On May 6, 2023 the New York Philharmonic performed at the newly renovated Geffen Hall at Lincoln Center. The performance included three 20th century compositions from disparate cultures soundly displayed which were: Shostakovich–violin concerto #1, George Walker – Sinfonia #1, and Respighi – Feste Romane, conducted by Gianandrea Noseda with violinist Leonidas Kavakos
In 1962, when Lincoln Center was making its debut as America’s premiere cultural performance center, along with the new Metropolitan Opera House, Vivian Beaumont Theatre and home for the New York City Ballet; the new home for New York’s finest orchestra founded in 1842, named Philharmonic Hall, was housing a rehearsal with the inimitable Music Director of The Cleveland Orchestra, George Szell. The uncompromising maestro gave the downbeat of the program that they intended to play. The orchestra sounded a few measures, when Szell abruptly stopped the musicians, turned to the few bigwigs in the house responsible for building the structure where they were presently seated, and is reported to have said to them:” Tear the place down and start over again. The hall is an insult to music.”
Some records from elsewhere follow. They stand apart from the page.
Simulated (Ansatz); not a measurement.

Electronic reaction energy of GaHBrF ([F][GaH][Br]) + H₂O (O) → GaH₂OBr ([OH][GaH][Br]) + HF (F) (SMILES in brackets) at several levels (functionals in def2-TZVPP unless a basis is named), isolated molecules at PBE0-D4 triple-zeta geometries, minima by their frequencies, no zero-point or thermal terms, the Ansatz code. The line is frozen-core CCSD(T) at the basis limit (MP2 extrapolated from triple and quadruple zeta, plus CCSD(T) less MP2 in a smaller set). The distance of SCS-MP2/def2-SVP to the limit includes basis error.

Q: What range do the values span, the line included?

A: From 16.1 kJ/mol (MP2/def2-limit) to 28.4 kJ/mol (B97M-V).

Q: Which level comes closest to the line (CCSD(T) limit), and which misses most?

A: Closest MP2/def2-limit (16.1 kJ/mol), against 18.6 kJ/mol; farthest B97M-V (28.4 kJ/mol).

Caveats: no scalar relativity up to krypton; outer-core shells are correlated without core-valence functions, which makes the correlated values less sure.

One can merely the imagine the horror of those recipients of that professional assessment from so unimpeachable an authority, yet they muddled on with the premieres and received the critical disparagement of the musicians, who could not HEAR one another on stage, and audiences who could do so only sporadically depending on the seating location. And so, a series of acoustic renovations began over the decades with nominal improvement at best, until curiously, as a rare benefit from the recent plague in which we all experienced suffering in varying degree, this most recent renovation, funded by David Geffen, and because performances there had to be shut down, it gave construction ample time to be completed in little more than a year, The New York Philharmonic players can finally actually share what they’re playing with one another with the results that Maestro Szell had wished for in the first place.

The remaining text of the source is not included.